J.P. MORGAN                                                                          FEES (AS ANNUAL
                                                                 ASSETS AS OF         PERCENTAGE OF
FUND                                              OBJECTIVE        6/30/04             NET ASSETS)
- ----                                              ---------        -------             -----------
                                                                       
ING JPMorgan Fleming International Portfolio   Capital Growth  $ 389.8 million  First $100 million -0.60%
                                                                                Next  $200 million -0.40%
                                                                                Next  $200 million -0.35%
                                                                                Over  $500 million -0.30%

AST International Equity Portfolio (American   Capital Growth  $ 310.3 million  First $250 million -0.35%
   Skandia)                                                                     Next  $250 million -0.33%
                                                                                Over  $500 million -0.30%

Accessor International Equity                  Capital Growth  $ 79.2  million  Base fee of: 0.20%
                                                                                Performance-based fee of:
                                                                                (greater than) 4.00%                         0.40%
                                                                                (greater than) 2.00%  and (less than) 4.00%  0.30%
                                                                                (greater than) 0.00%  and (less than) 2.00%  0.20%
                                                                                (greater than) -2.00% and (less than) 0.00%  0.10%
                                                                                (less than) -2.00%                           0.00%


DESCRIPTION OF THE PREVIOUS SUB-ADVISER AGREEMENT AND THE NEW SUB-ADVISER
AGREEMENTS

        The Fund began operations on May 2, 1994. The Previous Sub-Adviser
Agreement was last submitted for shareholder approval on May 2, 1994 in
connection with the commencement of the Fund's operations. The Previous
Sub-Adviser Agreement was last approved by the Trustees, including the Trustees
who are not "interested persons" of the Trust, AFIMS, the Sub-Advisers or their
affiliates at a meeting of the Board of Trustees on May 13, 2004. Except for
different effective and termination dates and the sub-advisory fee schedule, the
terms of the New Sub-Adviser Agreements are similar in all substantive respects
to the terms of the Previous Sub-Adviser Agreement.

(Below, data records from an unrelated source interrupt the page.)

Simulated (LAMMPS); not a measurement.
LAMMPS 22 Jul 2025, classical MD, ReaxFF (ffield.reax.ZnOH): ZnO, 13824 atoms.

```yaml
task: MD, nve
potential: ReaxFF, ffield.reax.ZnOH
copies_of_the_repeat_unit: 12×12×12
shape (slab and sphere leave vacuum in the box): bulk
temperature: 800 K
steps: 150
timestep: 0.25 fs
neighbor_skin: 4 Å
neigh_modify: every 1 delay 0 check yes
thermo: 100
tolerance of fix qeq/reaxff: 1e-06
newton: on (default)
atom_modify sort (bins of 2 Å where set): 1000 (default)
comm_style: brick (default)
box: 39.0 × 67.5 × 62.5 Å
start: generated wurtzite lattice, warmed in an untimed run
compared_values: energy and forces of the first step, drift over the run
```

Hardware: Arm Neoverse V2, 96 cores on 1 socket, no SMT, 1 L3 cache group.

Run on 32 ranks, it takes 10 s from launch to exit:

                                        5



        For its services provided under the Previous Sub-Adviser Agreement, BIAM
was paid by AFIMS a fee computed daily and paid quarterly at an annual rate
based on the average daily net assets of the Fund as set forth below:

        NET ASSETS                                    FEE RATE
        ----------                                    --------
        First $50 Million ..........................    0.45%
        Next $50 Million  ..........................    0.40%
        Over $100 Million ..........................    0.30%

        During the fiscal year ended December 31, 2003, AFIMS paid BIAM
$1,134,588 for its sub-advisory services pursuant to the Previous Sub-Adviser
Agreement. If the new sub-adviser fees had been in effect during the last fiscal
year, GMO and J.P. Morgan would have received $1,050,456, and $704,794,
respectively, ($1,755,250 in the aggregate) representing a total increase of
$620,662, or 54.70%, from the fees paid to BIAM. Based on the Fund's net assets
at June 30, 2004 of approximately $340,996,025, the annual aggregate sub-adviser
fees paid by AFIMS would increase from $1,147,988, to $1,774,233, an increase of
$626,245, or 54.55%.

        Under the New Sub-Adviser Agreement with GMO, the Manager will pay GMO a
fee computed daily and paid quarterly at an annual rate based on the
Sub-Adviser's portion of the average daily net assets of the Fund as described
below:

        NET ASSETS                                    FEE RATE
        ----------                                    --------
        First $50 Million ..........................    0.75%
        Next $50 Million  ..........................    0.60%
        Next $100 Million  .........................    0.55%
        Next $100 Million  .........................    0.50%
        Over $300 Million  .........................    0.45%

        Under the New Sub-Adviser Agreement with J.P. Morgan, the Manager will
pay J.P. Morgan a fee computed daily and paid quarterly at an annual rate based
on the Sub-Adviser's portion of the average daily net assets of the Fund as
described below:

        NET ASSETS                                    FEE RATE
        ----------                                    --------
        First $25 Million ..........................    0.60%
        Next $25 Million  ..........................    0.50%
        Next $50 Million   .........................    0.45%
        Over $100 Million  .........................    0.30%

        The New Sub-Adviser Agreements provide that GMO and J.P. Morgan, as
Sub-Advisers, in return for their fees, will manage the investment and
reinvestment of the Sub-Adviser's portion of the assets of the Fund subject to
the control and supervision of the Board of Trustees and in accordance with the
investment objective and policies of the Fund set forth in the Trust's current
registration statement and any other policies established by the Board of
Trustees or AFIMS. In this regard, it is the responsibility of GMO and J.P.
Morgan to make investment decisions and to place purchase and sale orders for
investment securities for their respective portion of the Fund. The New
Sub-Adviser Agreements state that GMO and J.P. Morgan will provide at their
expense all necessary investment, management and administrative facilities
needed to carry out their duties under the New Sub-Adviser Agreements, but
excluding brokerage expenses and pricing and bookkeeping services.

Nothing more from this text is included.